Stars: Ewan McGregor, Stellan Skarsgard, Damian Lewis, Naomie Harris, Jeremy Northam, Khalid Abdalla, Mark Gatiss, Saskia Reeves, Alicia von Rittberg, Alec Atgoff, Mark Stanley, Grigoriy Dobrygin, Marek Oravec, Velibor Topic, Jana Perez

Director: Susanna White

Tessa Ross, one-time director of film and drama at Channel 4 and briefly chief executive of the National Theatre before stepping down in 2015 after some six months in the job, is among the credited producers of this John le Carré adaptation.

The career of director Susanna White, too, has also been essentially in television (with the exception of her single feature Nanny McPhee Returns in 2010).
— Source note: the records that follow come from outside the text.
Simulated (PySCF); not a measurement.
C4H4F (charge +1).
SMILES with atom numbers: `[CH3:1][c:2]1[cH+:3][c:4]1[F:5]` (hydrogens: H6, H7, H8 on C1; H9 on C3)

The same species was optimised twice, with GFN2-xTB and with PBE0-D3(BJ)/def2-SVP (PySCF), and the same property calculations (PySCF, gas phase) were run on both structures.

All of which may go some way to explaining why this adequate but otherwise largely undistinguished espionage thriller largely resembles a made-for-television movie. And, since Channel 4 is among the credited production companies, that is probably its proper (and ultimate) home.

It’s unfortunate too, that Our Kind of Traitor was released while the brilliant BBC television miniseries version of The Night Manager was still fresh in viewers’ memories.

Here Hossein Amini’s adaptation of le Carre’s novel finds college professor Ewan McGregor holidaying in Marrakesh with his wife Naomi Harris in an attempt to heal the wounds left by his affair with a student.

McGregor is befriended by Russian oligarch Stellan Skarsgard and only later finds his new pal needs his help to escape the Russian mobsters for whom he has been laundering their ill-gotten gains.

And when Skarsgard enlists McGregor’s help in getting classified secrets to British intelligence, the professor and his wife are pitched into a series of life or death incidents across Europe and among crooked Londoners in league with corrupt Russian oligarchs with MI6 agent Damian Lewis as the catalyst-protector…

At one stage McGregor plaintively asks himself “What am I doing here?”

I empathised.

Our Kind of Traitor is perfectly efficient on both sides of the camera (although it’s sad to see Harris playing a cardboard character and, possibly although I hope that isn’t the case, because of her fame as Miss Moneypenny).

Lewis, happily, is infinitely better than in his celluloid disaster The Silent Storm, although at times his cut-price action spy turn could possibly be seen as a potential screen test for 007.

While there are no bad performances, there are no outstanding ones either, apart from Skarsgard whose larger-than-life villain, complete with a Russian(?) accent that wanders from scene to scene, is enjoyable.

Good cinematography (Anthony Dod Mantle), attractive locations and competent if uninspired direction clothe the passable story attractively enough but never quite manage to raise it above the level of ordinary.

Alan Frank

UK/France 2016. UK Distributor: StudioCanal. Colour.
107 minutes. Widescreen. UK certificate: 15.

Guidance ratings (out of 3): Sex/nudity 1, Violence/Horror 2, Drugs 1, Swearing 1.